When the Democrats controlled the House for decade after decade, Republicans seemed to take the view that there was little point in adding the unpleasantness of real fighting to the inevitability of life in the minority.

When the GOP took over in 1995, and again this year when Democrats came back to power, it was clear that both sides had a shot. In such circumstances, when the margin between triumph and electoral disaster is so narrow, each issue is more likely to be treated as a battleground.

Competitive politics is, however, producing more than just greater volumes of angry rhetoric. It also is making the parties more thorough in their campaigning.

As Democrats looked back on their defeat in November 2004, they saw they had been trounced by Republicans among that huge proportion of the electorate clumsily referred to as “values voters” or “faith voters.” And it swiftly became plain that the party planned to do something about it.

Many of the party’s leaders suddenly could be heard emphasizing their religious faith. House Speaker Nancy Pelosi (D-Calif.), for example, played up the fact that she is a Catholic, a mother of five and a grandmother. These were long-established facts, but had not been a prominent feature of her political profile previously.

Democratic presidential candidates are also wearing their faith on their sleeves — a fact that prompted Time magazine to publish a cover story last month under the headline “How the Democrats Got Religion.”

But the Dems’ efforts to win over religious people is a lot more systematic than is suggested by a few individual candidates emphasizing what they think voters like to hear. The Democratic National Committee (DNC) has hired staff to conduct outreach to values and faith voters. The committee had no such dedicated team in 2004.

As The Hill’s Alexander Bolton reports on the front page today, the team conducted pilot programs in six states last year and will expand into an undisclosed number of swing states for the next election.

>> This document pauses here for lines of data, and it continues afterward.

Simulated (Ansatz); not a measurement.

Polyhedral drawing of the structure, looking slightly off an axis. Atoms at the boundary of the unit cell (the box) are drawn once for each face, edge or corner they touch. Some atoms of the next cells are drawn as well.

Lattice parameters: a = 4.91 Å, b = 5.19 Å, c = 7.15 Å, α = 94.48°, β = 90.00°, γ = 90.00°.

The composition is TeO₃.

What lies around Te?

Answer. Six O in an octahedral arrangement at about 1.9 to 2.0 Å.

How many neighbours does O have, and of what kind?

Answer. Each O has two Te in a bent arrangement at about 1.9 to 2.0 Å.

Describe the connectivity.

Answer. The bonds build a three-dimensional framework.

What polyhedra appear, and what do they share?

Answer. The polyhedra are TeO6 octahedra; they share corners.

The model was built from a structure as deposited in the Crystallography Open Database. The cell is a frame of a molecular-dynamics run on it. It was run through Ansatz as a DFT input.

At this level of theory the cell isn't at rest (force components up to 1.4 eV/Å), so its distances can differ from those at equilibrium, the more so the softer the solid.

It will get out the vote and couch policy in a way that appeals to people whose votes are swayed by issues of values and
faith. That means underlining the moral force of renewing the federal children’s health insurance program, for example, and of improving education, and questioning policy and methods in Iraq.

This is just smart politics. DNC Chairman Howard Dean was criticized last cycle for his 50-state policy, which some thought meant resources were squandered in unwinnable states. The country’s ideological and partisan split, the 48-48 nation, means not only more partisanship; it also means greater thoroughness, and that neither party can afford to dismiss or take any sector of the country or electorate for granted.